Minimum support prices for farm produce should be paid by private traders, not just the government, the All India Kisan Sabha said on Friday.
The Left-affiliated farmers organisation, which is part of the ongoing farm protests, argued that its proposal for legally guaranteed MSPs would not place the entire additional burden on the government budget, or ultimately, the taxpayer. Instead, the large corporates who make large profits from agribusiness must be forced to share their surplus with the primary producers, AIKS general secretary Hannan Mollah told journalists.
“Basmati farmers get paid ₹18-30 per kg for their crop. The Adani group’s Fortune Special Basmati rice is sold at ₹208 per kg. Some brands sell in the range of ₹700 to ₹2,200 per kg. Those who make such immense profits must share some of it with primary producers. Why not pay ₹40 per kg to the farmer? There will still be plenty of profits left over,” he said.
Mr. Mollah argued that the Centre’s role was to enact a law stipulating that no one — neither government nor private players — could buy farm produce below the MSP rate. “We are not saying that the government should purchase everything. We are not stubborn. We understand that no government can pay that kind of money. Let the government buy 15%, [which is] needed for the public distribution system anyway. But the remaining 85% should also be bought at a remunerative price for the farmer,” he said.
He alleged that the only reason the government was not willing to consider this proposal was because it had “sold its soul to its corporate cronies” to ensure that they were guaranteed maximum profits at the cost of the farmer. “Every time we raised the MSP issue during the 10 rounds of talks, the government would say ‘later, later’,” he alleged.
The AIKS refuted the Prime Minister’s assertion that the protesting farmers were anti-reforms, and simply want to cling to the status quo. “We do not want the status quo situation where farmers are committing suicide, where 94% of farmers do not get MSP … We are in favour of pro-farmer reforms, not pro-corporate reforms,” said Mr. Mollah.
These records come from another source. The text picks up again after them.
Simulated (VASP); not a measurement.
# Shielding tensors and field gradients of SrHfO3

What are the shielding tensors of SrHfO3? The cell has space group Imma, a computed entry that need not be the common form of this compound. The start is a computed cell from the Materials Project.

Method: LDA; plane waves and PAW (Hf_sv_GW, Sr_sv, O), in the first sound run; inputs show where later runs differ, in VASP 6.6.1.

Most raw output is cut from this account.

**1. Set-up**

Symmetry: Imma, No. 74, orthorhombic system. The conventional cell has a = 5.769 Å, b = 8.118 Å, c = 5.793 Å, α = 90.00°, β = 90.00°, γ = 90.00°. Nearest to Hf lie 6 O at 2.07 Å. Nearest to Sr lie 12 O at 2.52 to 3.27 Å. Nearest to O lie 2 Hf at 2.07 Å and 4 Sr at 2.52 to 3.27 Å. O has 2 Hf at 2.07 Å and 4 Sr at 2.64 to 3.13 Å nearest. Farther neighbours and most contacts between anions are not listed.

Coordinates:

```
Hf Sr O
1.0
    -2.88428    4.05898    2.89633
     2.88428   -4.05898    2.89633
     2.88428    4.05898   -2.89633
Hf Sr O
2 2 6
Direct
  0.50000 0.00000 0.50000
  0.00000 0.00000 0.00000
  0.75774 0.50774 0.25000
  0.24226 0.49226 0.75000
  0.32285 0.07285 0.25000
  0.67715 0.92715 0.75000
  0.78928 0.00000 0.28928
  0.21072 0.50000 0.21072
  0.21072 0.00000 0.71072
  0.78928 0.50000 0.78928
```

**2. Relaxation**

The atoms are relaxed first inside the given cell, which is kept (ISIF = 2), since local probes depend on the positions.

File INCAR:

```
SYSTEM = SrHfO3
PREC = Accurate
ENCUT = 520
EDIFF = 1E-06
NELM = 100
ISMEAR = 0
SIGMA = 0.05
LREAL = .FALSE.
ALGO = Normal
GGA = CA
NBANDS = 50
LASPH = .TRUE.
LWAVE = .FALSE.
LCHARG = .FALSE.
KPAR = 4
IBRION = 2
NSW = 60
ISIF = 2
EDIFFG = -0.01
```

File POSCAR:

He urged reforms to create and strengthen non-profit social cooperatives for farmers so that they were able to undertake value additions such as agro-processing and marketing themselves. This would help minimise the differences between producer and consumer prices, he said. A legislative framework to encourage contract farming between farmers and cooperative institutions would also be a welcome reform, Mr. Mollah added.